Probability of n-bit sequence appearing at least twice in m-bit sequence

Question

Lets assume that we have a pattern $\alpha$ of bits of length $n$. Then I wish to know what the probability is of $\alpha$ appearing on a string of bits of length $m$ at least twice (where $m > n$), assuming that bit 1 and bit 0 are equiprobable (bin distribution).

So for example, lets assume $n=4$ and the sequence $\alpha$ is 0111, and $m=10$. So a valid ocurrence would be 011101010111, where we would have an $\alpha$ at the beginning and one at the end. Of course there are many more, but how can I calculate this probability depending on $n$ and $m$ ?

I reckon this also depends on how $\alpha$ looks like, since if for example $\alpha=$ 00010000, then nothing speaks against starting another ocurrence of $\alpha$ in the last 3 bits of the "old" $\alpha$, as the sequence some coinciding bits at the beginning and end.

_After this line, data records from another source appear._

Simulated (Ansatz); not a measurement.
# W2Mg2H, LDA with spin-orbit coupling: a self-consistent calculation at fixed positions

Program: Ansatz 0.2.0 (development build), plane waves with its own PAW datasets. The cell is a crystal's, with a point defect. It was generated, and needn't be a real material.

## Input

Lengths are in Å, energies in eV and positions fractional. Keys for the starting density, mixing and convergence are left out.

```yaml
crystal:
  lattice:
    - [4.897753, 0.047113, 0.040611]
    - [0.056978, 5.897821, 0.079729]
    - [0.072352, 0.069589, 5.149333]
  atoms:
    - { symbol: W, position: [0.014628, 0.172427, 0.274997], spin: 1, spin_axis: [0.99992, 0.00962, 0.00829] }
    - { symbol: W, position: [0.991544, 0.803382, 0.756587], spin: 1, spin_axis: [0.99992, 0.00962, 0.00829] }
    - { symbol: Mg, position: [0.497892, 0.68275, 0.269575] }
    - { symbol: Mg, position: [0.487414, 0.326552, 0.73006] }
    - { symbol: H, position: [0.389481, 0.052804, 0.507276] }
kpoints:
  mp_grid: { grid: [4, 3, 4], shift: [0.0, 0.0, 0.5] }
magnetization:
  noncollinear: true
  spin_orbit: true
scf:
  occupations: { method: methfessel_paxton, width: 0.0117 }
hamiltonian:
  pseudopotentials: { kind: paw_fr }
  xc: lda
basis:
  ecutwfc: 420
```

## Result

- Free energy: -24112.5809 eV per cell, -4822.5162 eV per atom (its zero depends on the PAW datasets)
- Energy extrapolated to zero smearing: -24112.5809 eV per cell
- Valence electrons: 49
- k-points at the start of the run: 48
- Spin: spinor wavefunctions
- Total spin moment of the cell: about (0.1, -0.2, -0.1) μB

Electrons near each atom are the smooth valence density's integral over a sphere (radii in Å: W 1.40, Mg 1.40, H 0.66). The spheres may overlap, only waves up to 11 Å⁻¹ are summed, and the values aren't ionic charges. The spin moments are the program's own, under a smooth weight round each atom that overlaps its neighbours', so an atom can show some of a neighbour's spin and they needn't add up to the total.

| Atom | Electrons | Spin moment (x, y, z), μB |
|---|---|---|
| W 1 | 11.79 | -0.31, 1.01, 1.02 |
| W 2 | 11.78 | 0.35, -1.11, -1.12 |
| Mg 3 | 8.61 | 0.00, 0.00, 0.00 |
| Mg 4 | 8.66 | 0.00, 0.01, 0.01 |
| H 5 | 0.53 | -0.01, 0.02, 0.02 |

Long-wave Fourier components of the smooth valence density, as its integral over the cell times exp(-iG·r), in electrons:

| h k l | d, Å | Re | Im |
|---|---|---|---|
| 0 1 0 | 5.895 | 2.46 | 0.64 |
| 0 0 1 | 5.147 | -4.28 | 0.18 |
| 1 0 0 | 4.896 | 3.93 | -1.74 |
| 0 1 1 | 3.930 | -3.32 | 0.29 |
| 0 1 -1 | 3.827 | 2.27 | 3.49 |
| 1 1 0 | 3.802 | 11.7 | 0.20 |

EDIT (to add comment as part of the question requirements)

An upper bound analysis for the error is also a valid answer. Intuition with simulations in R, Python or Matlab to arrive to that bound are also valid. I am not looking at ridiculous cases where $n$ is very small, say $\alpha$=01, but instead assume that $n$ is in the ballpark 10-20 and $m$ is a handful of hundreds (300-500).

EDIT2 changed twice for at least twice above, which was desired from the beginning.

Draw the Markov chain (it has $2n+1$ states), then evaluate the probability of being in the goal state of the Markov chain after $m$ transitions. — Neil G, Mar 17 '16 at 09:06
Can the occurences of the patterns overlap? Define a finite state machine which counts the number of occurences of the pattern. — kjetil b halvorsen, Mar 17 '16 at 11:45
@kjetilbhalvorsen yes, that is actually what I tried explaining in my last paragraph. The 2 ocurrences can overlap, depending on how the patter $\alpha$ is — titus.andronicus, Mar 17 '16 at 13:31
I think in general this is very difficult since the probability will depend on the actual pattern generated. Can you estimate this using a simulation or do you need an analytical solution as a function of $n$ and $m$? — dsaxton, Mar 21 '16 at 13:40
Do you want the probability of *exactly* two appearances or *at least* two appearances? Note that this question is closely related to [Penney's Game](http://stats.stackexchange.com/questions/12174). — whuber, Mar 24 '16 at 16:49
Further to whuber's link to a previous thread on SE discussing similar issues, Wikipedia has an article devoted to [Penney's game](https://en.wikipedia.org/wiki/Penney%27s_game). (The main extra point that's brought out in the wiki article is the non-transitivity of the game, which is not the key issue either here or in the linked thread, but is nonetheless a very interesting result.) A piece that discusses Conway's algorithm for calculating the winning odds is [here](https://web.archive.org/web/20150423224341/https://plus.maths.org/content/os/issue55/features/nishiyama/index). — Silverfish, Mar 26 '16 at 19:47

josliber · Accepted Answer · 2016-03-26T15:03:03.527

As @NeilG stated in the comments, the desired probability can still be computed exactly by defining a (2n+1)-state markov chain and computing the probability of having seen 2 copies of $\alpha$ after m iterations. The states in the markov chain will be of the form $(a, b)$, where $a$ is the number of times we have already seen $\alpha$ (0, 1, or 2), and $b$ is our progress in seeing $\alpha$ at the current position. For the small example provided with pattern 0111, the states are:

\begin{align*} (0,&~-) \\ (0,&~0) \\ (0,&~01) \\ (0,&~011) \\ (1,&~-) \\ (1,&~0) \\ (1,&~01) \\ (1,&~011) \\ (2,&~-) \\ \end{align*}

The transition probabilities are defined quite naturally. For pattern 0111, if we see a 0 from state $(0,~-)$ then we transition to $(0,~0)$ and otherwise we stay in $(0,~-)$. If we see a 1 from state $(0,~0)$ then we transition to $(0,~01)$ and otherwise we stay in $(0,~0)$, as we still have the first 0 in the pattern despite not getting a 1. If we see a 1 from state $(0,~01)$ then we transition to $(0,~011)$ and otherwise we go back to state $(0,~0)$. Finally, if we see a 1 from state $(0,~011)$ then we transition to $(1,~-)$, and otherwise we go back to $(0,~0)$. State $(2,~-)$ is an absorbing state.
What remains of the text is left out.